It’s Oscar Time!
As an avid life-long Academy Award watcher, I’ve always enjoyed attempting to see all Oscar-worthy films, along with selecting my personal winners. The Oscars are my Super Bowl so to speak, an activity I look forward to every year. It’s no surprise to me that I ventured into the realm of film criticism, as my determination to view all of the films was typically a solo endeavor. Yes, I became very comfortable viewing films by myself, as I would urge you all to do as well. I’ve come to realize that some people feel uncomfortable going to a film by themselves; take it from me—it’s liberating!
For those of you that don’t know me here’s a bit about how I started in the film industry. Looking back I actually started thinking about some sort of career in film when I accepted my first ‘Film Extra’ job in Chicago working on the film, The Express, (2007) a true historical film centered on Ernie Davis the first African-American to win the Heisman Trophy in 1961. It was a crazy first ‘Extra’ job as I wore a short wig and was placed in 1960s costuming along with hundreds of extras at Northwestern College Football Stadium in Evanston, IL. Little did I know that working on this film would lead to my first film writing column for a local magazine a few months later that same year.
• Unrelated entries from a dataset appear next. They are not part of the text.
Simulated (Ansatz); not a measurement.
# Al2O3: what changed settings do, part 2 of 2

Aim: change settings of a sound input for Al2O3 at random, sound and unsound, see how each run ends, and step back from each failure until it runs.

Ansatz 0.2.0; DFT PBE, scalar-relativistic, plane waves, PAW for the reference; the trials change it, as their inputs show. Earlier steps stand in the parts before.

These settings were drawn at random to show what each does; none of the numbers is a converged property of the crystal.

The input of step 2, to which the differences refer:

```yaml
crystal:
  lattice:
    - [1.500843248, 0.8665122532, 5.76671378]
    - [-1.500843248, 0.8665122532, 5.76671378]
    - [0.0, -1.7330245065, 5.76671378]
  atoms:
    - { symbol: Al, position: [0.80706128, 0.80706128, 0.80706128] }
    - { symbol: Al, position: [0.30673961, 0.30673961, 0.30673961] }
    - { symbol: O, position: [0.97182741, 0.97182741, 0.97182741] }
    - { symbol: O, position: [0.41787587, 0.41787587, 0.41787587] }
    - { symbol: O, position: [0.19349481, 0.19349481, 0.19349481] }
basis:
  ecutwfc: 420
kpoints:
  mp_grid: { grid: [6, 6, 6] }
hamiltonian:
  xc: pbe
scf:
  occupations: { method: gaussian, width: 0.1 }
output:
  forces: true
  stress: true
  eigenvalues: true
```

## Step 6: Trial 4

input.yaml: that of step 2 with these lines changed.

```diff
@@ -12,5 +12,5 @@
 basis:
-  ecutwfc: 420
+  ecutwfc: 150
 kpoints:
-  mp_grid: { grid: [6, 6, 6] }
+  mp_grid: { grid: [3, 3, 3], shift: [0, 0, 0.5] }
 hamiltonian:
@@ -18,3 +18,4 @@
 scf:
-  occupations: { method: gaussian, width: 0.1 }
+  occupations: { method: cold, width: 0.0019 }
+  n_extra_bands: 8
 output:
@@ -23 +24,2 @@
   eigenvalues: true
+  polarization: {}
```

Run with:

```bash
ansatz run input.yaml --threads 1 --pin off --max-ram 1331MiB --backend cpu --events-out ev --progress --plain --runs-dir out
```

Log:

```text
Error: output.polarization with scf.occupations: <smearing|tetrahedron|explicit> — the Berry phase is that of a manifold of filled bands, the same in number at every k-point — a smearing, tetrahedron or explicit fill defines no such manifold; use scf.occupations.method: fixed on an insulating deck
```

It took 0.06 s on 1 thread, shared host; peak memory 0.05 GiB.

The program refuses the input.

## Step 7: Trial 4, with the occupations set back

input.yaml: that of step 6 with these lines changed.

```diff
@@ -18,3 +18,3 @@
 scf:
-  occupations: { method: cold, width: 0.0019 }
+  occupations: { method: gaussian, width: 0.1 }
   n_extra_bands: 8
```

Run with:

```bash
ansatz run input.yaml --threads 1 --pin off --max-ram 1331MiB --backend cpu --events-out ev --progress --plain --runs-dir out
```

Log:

(I’ll add more in future blog posts about my ‘Film Extra’ days, as they are very fond memories of mine.)
My official film journalism career began on June 8, 2008, of which I was invited by a Chicago publicist to interview three stars of the film, Kit Kittredge: An American Girl; Abigail Breslin, Joan Cusack and Chris O’Donnell for my monthly column Sarah’s Backstage Pass® in a local Naperville magazine I was writing for at the time. In the fall of 2009 I became a member of the Chicago Film Critics Association after submitting around 150 written reviews. As they say, the rest is history, with my main press outlets being radio as WINDam560 Hollywood 360’s weekly film critic and online free-lance writing.
I’ll update this blog until all of the main awards have been covered, here’s my take on Best Actor and Best Supporting Actor:
*ACTOR IN A LEADING ROLE- Casey Affleck, Andrew Garfield could be the upset
Nominees: Casey Affleck (Manchester by the Sea), Andrew Garfield (Hacksaw Ridge), Ryan Gosling (La La Land), Viggo Mortensen (Captain Fantastic), Denzel Washington (Fences)
Casey Affleck has a strong chance of winning for his guilt and grief role in Manchester By the Sea. His emotions are so deep; his soul appears to have been reduced to a hollow shell. We are saddened by his situation and root for him to find some sort of happiness; whatever that may be. Truly an authentic, remarkable performance.
However, I do feel that Andrew Garfield had the more physically challenging role. Oscar tradition does tend to lean toward that attribute as in Eddie Redmayne’s performance of Stephen Hawkings in 2015 for The Theory of Everything beating out favorite Michael Keaton in Birdman.
*ACTOR IN A SUPPORTING ROLE-Mahershala Ali
Nominees: Jeff Bridges (Hell or High Water), Mahershala Ali (Moonlight), Dev Patel (Lion), Lucas Hedges (Manchester by the Sea), Michael Shannon (Nocturnal Animals)
My favorite performance is Lucas Hedges (Manchester by the Sea), playing a grieving teen navigating the feelings of the loss of a parent, while also attempting to find a new normal. Writer/director Kenneth Lonergan’s crisp, sharp script is written perfectly for this part, which by the way will probably win Best Original Screenplay. We root for Lucas, and more importantly, we care about him. He’s heart-wrenchingly sorrowful, with bursts of comedy while entertaining−−a pure delight to watch.
Dev Patel’s performance in (Lion), is complex as he’s mainly angry and frustrated as he also deals with feelings of the loss of a parent, who’s additionally, facing the overwhelming odds of being reunited with that parent. Dev has a great chance of winning as he has the added bonus of Oscar history on his side of playing a poor orphaned teen in the Best Picture Slumdog Millionaire in 2008.
Mahershala Ali as Juan, the drug dealer in (Moonlight) to Chiron’s crack-addicted mom part has the least screentime, but is a powerful, stand-alone performance. He’s an unlikely friend to Chiron, yet takes him under his wing and shows him the goodness in this world. I predict he will win, due to the incredible, unforgettable and beautifully filmed scene in which he teaches Chiron to swim. Oscar traditionally likes memorable lines, performances or a scene.